Startup Of Malikai Oil Field To Boost Malaysia's Kimanis Exports
SINGAPORE, Dec 13 (Reuters) - Malaysia is expected to start oil production at the end of December at a deepwater field that could lift February export volumes of key grade Kimanis by 25 percent from January, two sources with knowledge of the matter said on Tuesday.
Operated by Royal Dutch Shell, the Malikai field off the East Malaysian state of Sabah could boost exports of Kimanis to 193,000 barrels per day in February, or nine 600,000-barrel cargoes, they said, meeting crude demand from Australia and India.

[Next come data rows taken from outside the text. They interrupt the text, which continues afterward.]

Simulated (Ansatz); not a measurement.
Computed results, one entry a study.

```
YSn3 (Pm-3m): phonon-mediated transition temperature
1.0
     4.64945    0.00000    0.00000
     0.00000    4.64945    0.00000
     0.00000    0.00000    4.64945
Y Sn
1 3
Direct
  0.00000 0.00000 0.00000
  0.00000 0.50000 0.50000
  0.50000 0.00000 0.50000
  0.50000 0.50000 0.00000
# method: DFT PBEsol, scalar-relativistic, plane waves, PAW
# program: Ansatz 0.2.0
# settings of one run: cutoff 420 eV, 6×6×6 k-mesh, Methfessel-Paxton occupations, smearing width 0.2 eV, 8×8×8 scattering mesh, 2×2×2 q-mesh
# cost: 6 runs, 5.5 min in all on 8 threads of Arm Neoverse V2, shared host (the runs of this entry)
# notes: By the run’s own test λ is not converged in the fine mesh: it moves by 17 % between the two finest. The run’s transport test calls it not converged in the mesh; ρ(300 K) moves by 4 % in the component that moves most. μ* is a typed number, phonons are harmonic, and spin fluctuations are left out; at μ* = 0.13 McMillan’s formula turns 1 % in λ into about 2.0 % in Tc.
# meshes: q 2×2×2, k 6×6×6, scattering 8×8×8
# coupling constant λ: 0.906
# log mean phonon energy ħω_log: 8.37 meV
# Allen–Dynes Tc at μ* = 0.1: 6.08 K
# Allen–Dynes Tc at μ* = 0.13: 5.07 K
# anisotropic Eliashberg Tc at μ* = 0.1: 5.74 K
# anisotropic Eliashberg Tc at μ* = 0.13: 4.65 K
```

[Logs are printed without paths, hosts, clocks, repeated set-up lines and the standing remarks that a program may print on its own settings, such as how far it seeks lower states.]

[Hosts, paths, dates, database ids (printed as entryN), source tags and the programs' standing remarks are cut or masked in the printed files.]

The sources spoke on the condition of anonymity as they were not authorised to speak to media. Shell and its partner, Malaysia's state-owned energy company Petronas, declined to comment.
The new production will come after Malaysia joined producers from outside of the Organization of Petroleum Exporting Countries (OPEC) on Sunday to cut output along with its OPEC counterparts. News of the agreement boosted global oil prices by more than 6 percent to 18-month highs on Monday.
"Malaysia will benefit from the oil price increase as they have maintained production levels and can maintain it till 2024 at least," said Subramanya Bettadapura, a Frost & Sullivan analyst in Kuala Lumpur.
The Malikai oilfield is expected to keep the country's overall crude output steady at 700,000 bpd in 2017 from 2016 as it will replace declining output at mature fields such as former flagship field Tapis, the sources said.
Malikai lies around 100 kilometres (60 miles) off Sabah in waters about 500 metres deep and comprises two main reservoirs that will produce 60,000 barrels per day at their peak.
The oil will be blended with oil from another Shell-operated field, Gumusut-Kakap, and exported as Kimanis, a medium-sweet crude with an API gravity of 38.61 degrees and a sulphur content of 0.06 percent. Production at the Gumusut-Kakap field has reached about 160,000 bpd after it started up in late 2014.
ConocoPhillips is the third shareholder in the two fields.